With the exception of producers in Florida, vegetable and melon growers across the United States are expected to decrease production in 2002, according to a recent USDA report.
“Although shipping-point prices last spring were 6 percent higher than the previous year, growers and shippers, along with their lenders, will likely remain conservative until clear evidence of improving domestic and export demand appears,” the April Vegetable and Melons Outlook says.
Put out by USDA's Economic Research Service, the report says the number of harvested acres of fresh vegetables and melons in 2002 will be down two percentage points overall. More specifically, vegetable and melon acreage is projected by USDA to decline by 12 percent in Texas, 3 percent in California, and 2 percent in Georgia. Florida growers, meanwhile, are expected to harvest slightly more acreage than in 2001.
Nationwide, melon acreage is projected to decline by four percent in 2002, with watermelons taking the biggest hit with a five-percent drop.
“Despite limited recovery in average prices last year, area devoted to the three leading melon crops was again reduced this spring. Melon area dropped 4 percent after being cut 11 percent last spring,” USDA reports.
“The weak economy of the past year is likely the source of pessimism in melon markets. However, over the last decade, a combination of improved per acre yields and import pressure at the beginning and end of the domestic season have likely restrained price gains and acreage growth.”
The two crops that may be putting the most downward pressure on prices and acreage are watermelons and cantaloupes. Watermelon yields have risen an estimated 56 percent since 1992, while 35 percent of cantaloupe consumption now comes from imports, compared with 23 percent in the period between 1989 and 1991, USDA reports.
In comparison to melons, tighter supplies of most fresh-market vegetables combined with acreage decreases are pushing grower and retail prices upward.
Fresh market shipments, including imports, were one percent below a year ago during the first quarter of 2002, with March volume down 11 percent. As a result, grower prices averaged 53 percent higher for the quarter and retail prices averaged eight percent above a year earlier, the USDA outlook report says.

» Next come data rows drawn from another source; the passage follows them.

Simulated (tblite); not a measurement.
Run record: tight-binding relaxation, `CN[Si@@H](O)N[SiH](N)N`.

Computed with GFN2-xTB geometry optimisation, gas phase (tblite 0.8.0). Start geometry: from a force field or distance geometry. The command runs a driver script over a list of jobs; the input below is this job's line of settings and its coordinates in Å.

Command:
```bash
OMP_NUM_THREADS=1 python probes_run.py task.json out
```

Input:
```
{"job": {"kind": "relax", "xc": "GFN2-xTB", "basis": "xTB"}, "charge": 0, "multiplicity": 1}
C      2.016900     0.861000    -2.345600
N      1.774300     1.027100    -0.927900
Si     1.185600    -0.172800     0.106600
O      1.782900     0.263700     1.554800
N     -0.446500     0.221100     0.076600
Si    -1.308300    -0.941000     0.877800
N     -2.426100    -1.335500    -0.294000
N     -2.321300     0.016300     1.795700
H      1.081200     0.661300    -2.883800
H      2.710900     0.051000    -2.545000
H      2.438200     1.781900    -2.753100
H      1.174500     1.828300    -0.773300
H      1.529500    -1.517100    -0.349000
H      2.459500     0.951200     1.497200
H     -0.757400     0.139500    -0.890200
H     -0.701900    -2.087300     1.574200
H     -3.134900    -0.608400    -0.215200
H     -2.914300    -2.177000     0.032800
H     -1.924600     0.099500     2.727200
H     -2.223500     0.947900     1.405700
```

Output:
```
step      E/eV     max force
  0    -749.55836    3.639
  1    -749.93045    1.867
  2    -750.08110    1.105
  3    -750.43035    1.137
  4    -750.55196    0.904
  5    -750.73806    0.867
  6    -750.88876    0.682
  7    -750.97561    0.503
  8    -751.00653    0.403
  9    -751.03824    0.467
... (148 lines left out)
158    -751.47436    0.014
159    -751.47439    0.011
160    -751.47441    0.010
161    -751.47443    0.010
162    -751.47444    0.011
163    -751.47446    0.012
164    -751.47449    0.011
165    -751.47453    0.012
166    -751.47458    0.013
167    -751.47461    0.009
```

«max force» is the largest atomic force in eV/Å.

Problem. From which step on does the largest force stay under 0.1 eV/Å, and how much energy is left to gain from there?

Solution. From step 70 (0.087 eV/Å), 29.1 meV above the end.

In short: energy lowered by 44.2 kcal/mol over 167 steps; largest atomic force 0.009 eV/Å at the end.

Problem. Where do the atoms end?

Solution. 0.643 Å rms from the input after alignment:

Leading the charge in higher prices is head lettuce with a 2002 first quarter price increase of 202 percent, followed by cauliflower, up 68 percent, and broccoli, up 63 percent.
Fueling the rise in lettuce prices are short supplies caused by the combination of a 3 percent cut in acreage, unusually warm fall weather, and a persistent run of colder-than-normal weather in the main California and Arizona desert winter vegetable growing regions.
These factors also contributed to well below normal head sizes and weights.
Contributing to the shortage was an increased demand by processors of bagged salads and other fresh-cut products. These firms, the report says, require a certain volume of lettuce to prepare their products and generally have contracts with growers to supply it.
With per-acre yields down, more acreage is required to satisfy processor needs, leaving less product to be shipped into the retail bulk market.
“In the face of improving demand from a strengthening economy, this forced shipping point prices in March to run as much as seven times above a year earlier for a 24-head carton of film-wrapped iceberg lettuce,” USDA reports. “Improving supplies of iceberg lettuce from California's San Joaquin Valley helped topple record-high shipping point prices from nearly $60 per 24-head carton of film-wrapped lettuce in late March to less than $5 per carton in early April.”
USDA's Economic Research Service says it expected lettuce prices to remain volatile into early May, at which time the Salinas Valley would supply the bulk of the nation's lettuce. That's important because less than 1 percent of U.S. head lettuce consumption comes from outside the United States, because domestic shippers usually offer a steady supply of low-cost lettuce.
Overall, harvested acres of 11 fresh vegetables fell 1 percent this spring. USDA says gains of 4 percent for tomatoes and bell peppers were outweighed by reduced area for broccoli, carrots, cucumbers and cabbage.
“In addition to lower acreage, spring shipment volume could be trimmed as a result of brief cold snaps in Florida, Georgia and Texas. Reports of wind-caused bloom drop and uneven plant growth due to earlier temperature extremes, both cold and hot, may lead to sporadic spring shipment volume and price fluctuations well into May,” USDA reports.
The Economic Research Service is forecasting per capita vegetable and melon use will rise 1 percent to 451 pounds per person in 2002, with most of the increase coming from processing vegetables. However, little change in use is expected, as reduced domestic output will likely be offset by rising imports.